S-COP-LAWS: Staten Island Has Lots and Lots of Recklessly Driving Cops
Want to be safe in Staten Island? Don’t be on the streets when cops are driving to or leaving their station houses.
Two Staten Island precincts — the 120th in St. George and the 122nd on the South Shore — are staffed with cops who are among the worst drivers for repeat serious violations caught on the city’s school zone speed camera system.
How bad? In the congested 120th, which includes Borough Hall, the courthouse, the baseball stadium and the Staten Island Ferry terminal, we ran the plates of 62 cars parked in NYPD-only spaces, or parked illegally with department-issued placards and found:
- 58 of the police employees’ personal vehicles – that’s 93.5 percent! – had received at least one ticket of some kind.
- 54 of the cars – or 87 percent! – had committed at least one serious moving violation, such as running a red light or speeding.
- And 46 cars – which is 74 percent! – had more than one of the serious violations.
Those numbers are even more alarming than other precincts that have been part of Streetsblog’s two-week investigation into recklessly driving police officers. Up to this point, we had run the plates on 803 cars belonging to cops or other police employees parked outside about a dozen station houses in Brooklyn Queens and Manhattan. Those numbers were bad, but not as bad as the 120th.
Of the cars we checked:
- 619 — or 77 percent — had been ticketed at least once.
- 471 — or 58 percent — had been ticketed for at least one serious moving violation.
- And 300 — or 37 percent — had received multiple serious violation tickets.

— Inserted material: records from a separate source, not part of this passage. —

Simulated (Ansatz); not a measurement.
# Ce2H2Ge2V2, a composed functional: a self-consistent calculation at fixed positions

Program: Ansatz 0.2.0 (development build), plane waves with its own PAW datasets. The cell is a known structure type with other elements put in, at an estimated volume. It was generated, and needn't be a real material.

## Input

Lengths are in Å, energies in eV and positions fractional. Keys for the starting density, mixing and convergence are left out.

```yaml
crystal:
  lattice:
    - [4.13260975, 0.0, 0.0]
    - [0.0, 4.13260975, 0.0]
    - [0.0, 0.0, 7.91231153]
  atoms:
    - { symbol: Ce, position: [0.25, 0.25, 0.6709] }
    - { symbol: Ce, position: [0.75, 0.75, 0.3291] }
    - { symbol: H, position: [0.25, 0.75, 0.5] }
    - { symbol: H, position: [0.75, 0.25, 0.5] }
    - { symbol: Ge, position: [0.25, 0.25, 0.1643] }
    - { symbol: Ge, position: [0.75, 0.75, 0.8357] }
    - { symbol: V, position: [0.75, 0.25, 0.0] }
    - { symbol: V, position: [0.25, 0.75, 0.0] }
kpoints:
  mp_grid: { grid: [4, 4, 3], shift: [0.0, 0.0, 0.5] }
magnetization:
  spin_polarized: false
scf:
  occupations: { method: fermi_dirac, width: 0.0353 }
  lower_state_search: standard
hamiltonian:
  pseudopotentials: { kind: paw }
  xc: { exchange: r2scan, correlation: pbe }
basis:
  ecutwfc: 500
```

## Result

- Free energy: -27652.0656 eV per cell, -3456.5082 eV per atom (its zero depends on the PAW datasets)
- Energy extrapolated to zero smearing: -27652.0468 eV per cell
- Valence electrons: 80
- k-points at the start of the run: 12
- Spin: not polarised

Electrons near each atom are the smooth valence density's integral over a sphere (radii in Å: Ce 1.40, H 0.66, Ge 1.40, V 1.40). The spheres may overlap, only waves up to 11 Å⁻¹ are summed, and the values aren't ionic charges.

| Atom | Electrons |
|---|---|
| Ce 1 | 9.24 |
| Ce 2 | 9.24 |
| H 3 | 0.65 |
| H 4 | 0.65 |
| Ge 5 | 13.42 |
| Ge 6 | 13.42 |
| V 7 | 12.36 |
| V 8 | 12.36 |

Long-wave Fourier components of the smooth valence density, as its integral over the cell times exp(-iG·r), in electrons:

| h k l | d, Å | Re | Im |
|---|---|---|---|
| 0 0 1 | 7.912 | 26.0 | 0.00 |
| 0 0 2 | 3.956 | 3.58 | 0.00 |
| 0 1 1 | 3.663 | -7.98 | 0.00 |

Staten Island’s 120th Precinct has double the rate of other NYPD officers who have multiple speeding tickets.
Comparing the 120th to regular drivers is even more alarming. As part of our series, we ran the plates of 100 cars parked on typical residential streets in Brooklyn and Manhattan. Only 19 percent of everyday people get multiple moving violations — roughly one-forth the rate of officers at the 120th.
Staten Island’s 122nd Precinct had safer drivers than the 120th, but those cops were still far less safe than the citywide average. At the 122nd, we were able to only check the driving records of 25 cars visibly parked in NYPD-only spots, or parked illegally with placards, and discovered:
- 17 of the police employees’ personal vehicles — 68 percent — had received at least one ticket of some kind.
- 16 of the cars — or 64 percent — had committed at least one serious moving violation, such as running a red light or speeding.
- And 12 cars — which is 48 percent — had more than one of the serious violations.
Add it all up, and here are the new citywide totals from Streetsblog’s “S-cop-laws” series:
- We’ve now run 890 police employees’ cars through the Howsmydrivingny database.
- 694 cars — or 78 percent — have at least one ticket.
- 541 cars — or 61 percent — have at least one serious moving violation.
- 358 cars — or 40 percent — have multiple serious moving violations, the most deadly type of infraction.
(Caveats: 1. These numbers do not include cops who had defaced their license plates — or covered or removed them entirely — which is epidemic around Staten Island station houses. One cop, for example, had 10 tickets for not having a front license plate in just 12 months — but there’s no telling how many moving violations he didn’t receive as a result of his illegal activity. 2. School zone speed cameras only operate in 140 places citywide, so very few are on Staten Island. 3. Speed zone cameras only operate during school hours, greatly reducing the number of speeding tickets that might otherwise be issued. 4. Cops are very unlikely to write tickets to each other, also depressing the number of summonses.)
We reached out to Staten Island Borough President Jimmy Oddo, but got no response.
NYPD spokesman Phil Walzak told us, ““Everyone in New York City must follow traffic laws. The NYPD has vigorously supported Vision Zero and enthusiastically promotes safe driving, and the results have been dramatic: fewer lives lost due to traffic collisions, and significantly safer New York City streets over the last five years.”
Perhaps, but the worst offenders on Staten Island include: one cop in the 120 who has 10 tickets since March, 2018 for not having a plate, which likely means he has many camera violations that could not be recorded; one cop with five speeding tickets and one red light ticket — whose car would have been impounded under the previsions of a pending City Council bill; four cops with four speeding tickets and one red-light ticket; one with five speeding tickets and three red-light tickets; one with six speeding tickets and one red-light ticket; one with seven speeding tickets since 2014; one with seven red-light tickets and one speeding ticket; one cop with three speeding tickets and a car covered in “Make America Great Again” and Second Amendment stickers; one with 10 speeding tickets and one red-light ticket; and one with seven red-light tickets and 10 speeding tickets, who also would have lost his car under that council bill.